Files
the_information_nexus/docs/financial_docs/Database_Schema.md

4.2 KiB

Objective

Create a unified database schema to store and analyze forex market data from Oanda, focusing on multiple currency pairs with the flexibility to support a wide range of analytical and machine learning workloads.

Schema Design

The schema is designed to store time-series data for various forex instruments, capturing price movements and trading volumes over time, along with allowing for the storage of additional, flexible data points.

Proposed Schema for SQLite3

CREATE TABLE forex_data (
    id INTEGER PRIMARY KEY AUTOINCREMENT,
    instrument TEXT NOT NULL,
    timestamp DATETIME NOT NULL,
    open REAL NOT NULL,
    high REAL NOT NULL,
    low REAL NOT NULL,
    close REAL NOT NULL,
    volume INTEGER,
    additional_info TEXT
);

Adaptation for TimescaleDB (PostgreSQL)

CREATE TABLE forex_data (
    id SERIAL PRIMARY KEY,
    instrument VARCHAR(10) NOT NULL,
    timestamp TIMESTAMPTZ NOT NULL,
    open NUMERIC NOT NULL,
    high NUMERIC NOT NULL,
    low NUMERIC NOT NULL,
    close NUMERIC NOT NULL,
    volume NUMERIC,
    additional_info JSONB,
    CONSTRAINT unique_instrument_timestamp UNIQUE (instrument, timestamp)
);

Key Components Explained

  • id: A unique identifier for each row. Simplifies data retrieval and management, especially for ML applications where each data point might need to be uniquely identified.

  • instrument: Specifies the forex pair (e.g., 'EUR_USD', 'GBP_JPY'), allowing data from multiple instruments to be stored in the same table.

  • timestamp: Records the datetime for each data point. It's crucial for time series analysis. TIMESTAMPTZ in TimescaleDB ensures time zone awareness.

  • open, high, low, close: Represent the opening, highest, lowest, and closing prices for the instrument within the specified time interval.

  • volume: Represents the trading volume. It's optional, recognizing that volume data might not always be available or relevant.

  • additional_info: A flexible JSONB (or TEXT in SQLite) column for storing any additional structured data related to the data point, such as bid/ask prices, computed indicators, or metadata.

  • unique_instrument_timestamp: Ensures data integrity by preventing duplicate entries for the same instrument and timestamp.

Transitioning from SQLite3 to TimescaleDB

This schema is designed with compatibility in mind. The transition from SQLite3 to TimescaleDB involves type adjustments and taking advantage of TimescaleDB's features for time-series data. Upon migration, you would:

  1. Convert data types where necessary (e.g., TEXT to VARCHAR, DATETIME to TIMESTAMPTZ, TEXT containing JSON to JSONB).
  2. Apply TimescaleDB's time-series optimizations, such as creating a hypertable for efficient data storage and querying.
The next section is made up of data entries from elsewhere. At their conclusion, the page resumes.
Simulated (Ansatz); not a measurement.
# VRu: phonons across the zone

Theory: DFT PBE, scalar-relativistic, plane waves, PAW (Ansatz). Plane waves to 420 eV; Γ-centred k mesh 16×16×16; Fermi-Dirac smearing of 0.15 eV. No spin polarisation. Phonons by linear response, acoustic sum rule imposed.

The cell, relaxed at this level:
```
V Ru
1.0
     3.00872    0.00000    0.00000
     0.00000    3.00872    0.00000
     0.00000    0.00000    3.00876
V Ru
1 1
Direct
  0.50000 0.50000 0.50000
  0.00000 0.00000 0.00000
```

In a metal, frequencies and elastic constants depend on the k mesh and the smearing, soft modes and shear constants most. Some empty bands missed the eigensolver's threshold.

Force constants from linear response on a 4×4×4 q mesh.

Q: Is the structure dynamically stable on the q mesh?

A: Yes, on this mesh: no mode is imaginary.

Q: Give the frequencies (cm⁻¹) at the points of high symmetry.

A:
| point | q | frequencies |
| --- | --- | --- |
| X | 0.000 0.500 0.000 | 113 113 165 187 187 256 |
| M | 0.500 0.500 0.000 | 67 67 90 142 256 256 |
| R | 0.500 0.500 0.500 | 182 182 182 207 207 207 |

Documentation and Usage Notes

  • Granularity: Decide on the granularity (e.g., tick, minute, hourly, daily) based on your analytical needs. This affects the timestamp and potentially the volume and price precision.
  • Time Zone Handling: Be mindful of time zones, especially if analyzing global markets. TIMESTAMPTZ in TimescaleDB helps manage time zone complexities.
  • Data Integrity: The unique constraint on instrument and timestamp prevents data duplication, ensuring the database's reliability for analysis.
  • Extensibility: The additional_info JSONB column allows for the addition of new data points without schema modifications, offering extensibility for future analysis needs.
  • Machine Learning and Analysis: This schema supports direct use with Python's data analysis libraries (e.g., Pandas for data manipulation, Scikit-learn for ML modeling) by facilitating the extraction of features directly from stored data.

Conclusion

This guide provides a blueprint for a database schema capable of supporting comprehensive forex data analysis and machine learning workloads, from initial development with SQLite3 to a scalable, production-ready setup with TimescaleDB. By focusing on flexibility, scalability, and compatibility, this schema ensures that your database can grow and evolve alongside your analytical capabilities, providing a solid foundation for extracting insights from forex market data.